On 9/27/2014 9:59 PM, Josh Dersch wrote:
On 9/27/2014 2:11 PM, Tony Duell wrote:
Incidneatlly, no matter what it says on the cover over the core mat, you
can take it off quite easily without damage. Just don't drop it on the
corse.
If it is the core address wire in the mat, you may have big problems.
Some of these mats had the cores cast onto the array of wires, no
pre-made cores that were threaded with the wires. In which case,
replacing the wire might be impossible.
My first throught was 'have a go anyway. If you wreck the board, well, it
doesn't work now'. And then I thoguth that no, you should treat it with
care. Even if you don't have the skill to fix it now, you might do so i
nthe future. Or somebody else might have a go. In any case, you don't
want ot make thigns worse.
I do have a semi-crazy idea: The H214 I have is 8Kx18 bits (i.e. parity). If I were to
disable parity on the control boards and reroute one of the parity-related lines for this
damaged section, maybe I could get a complete 8Kx16?
I'll have to do a bit more research...
- Josh
OK -- I spent a bit of time looking at the schematics for the H215 in pursuit of my crazy
plan and I was initially puzzled -- it didn't actually look like there's hardware
on the board (or the associated control/driver logic) to actually address 18 bits. I saw
the sense/inhibit lines for bit P0 and P1 outlined, but there are no associated diodes on
the X/Y switches.
After reading through a few different sets of documentation, it turns out that these
lines are driven by an optional parity controller, the M7259 (which, when combined with an
H215, G109 and G231 makes an MM11-LP). The M7259 apparently contains the diodes
"missing" from the H215 to drive the parity lines. Of course I don't have
this board in my 11/05, which makes me wonder why it has an 18-bit core plane to begin
with...
At any rate -- I can't find a schematic for the M7259, which would help narrow down
which edge connector pins on the H215 are used for the X/Y selectors for the additional
parity bits. I could do this by process of elimination, but just in case someone happens
to have this scanned, I figured I'd ask?
Unless I've missed something in the way this board is organized, I wouldn't expect
to see additional X/Y addressing diodes/selectors for the parity bits. The parity bits
would typically just be two extra bit-arrays woven into the existing X/Y address wires.
If you envision the cores as being in a 3-D coordinate system, where X/Y constitute the
address space and Z is the bits in a word, the board is X*Y*Z = 128*64*18.

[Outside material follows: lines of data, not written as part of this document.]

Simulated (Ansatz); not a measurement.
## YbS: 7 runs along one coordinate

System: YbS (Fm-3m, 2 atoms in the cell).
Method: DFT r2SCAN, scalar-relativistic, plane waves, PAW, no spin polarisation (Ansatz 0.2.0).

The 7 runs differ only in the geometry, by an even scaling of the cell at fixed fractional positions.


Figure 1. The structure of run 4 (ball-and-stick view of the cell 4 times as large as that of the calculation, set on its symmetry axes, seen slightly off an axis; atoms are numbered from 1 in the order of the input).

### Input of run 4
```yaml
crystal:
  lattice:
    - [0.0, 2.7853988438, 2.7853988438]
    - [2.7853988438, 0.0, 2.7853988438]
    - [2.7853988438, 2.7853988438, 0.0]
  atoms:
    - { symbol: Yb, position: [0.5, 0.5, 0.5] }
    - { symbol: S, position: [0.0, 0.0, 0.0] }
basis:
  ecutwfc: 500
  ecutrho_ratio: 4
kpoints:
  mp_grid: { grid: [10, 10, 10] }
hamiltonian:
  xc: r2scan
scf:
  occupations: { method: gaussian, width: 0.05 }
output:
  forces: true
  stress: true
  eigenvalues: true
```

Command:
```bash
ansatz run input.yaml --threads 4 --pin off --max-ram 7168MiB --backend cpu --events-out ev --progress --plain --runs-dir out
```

The two parity bits added two XY planes (planes perpendicular to the Z axis), while the
bad X address line takes out one of the 128 YZ planes (planes perpendicular to the X
axis). While you have 2*64*128 'extra' cores, and only 18*64 inaccessible cores,
the extra (parity) cores are not configured/wired in a useful way for the fault.
In principle you could hack the board to swap the bad address line with the 'last'
address line, so you were just missing 64 words at the end of the 8K but the board traces
probably aren't very amenable to such rework.
Something that might be a simple hack would be to swap two entire columns in the
X-coordinate sub-matrix, to wit: swap FD1/XS05 with FK1/XS15.
It should just be swapping two traces near the connector which goes to the addressing
board.
That should move the 64-word 'hole' from 012000 up to 036000, so the board would
provide a contiguous 15KBytes/7.5KW from 0, rather than just 5KBytes/2.5KW.
As others have suggested, I'd at least try to spot the location of the (presumed)
break in the bad address wire to assess it for potential repair first.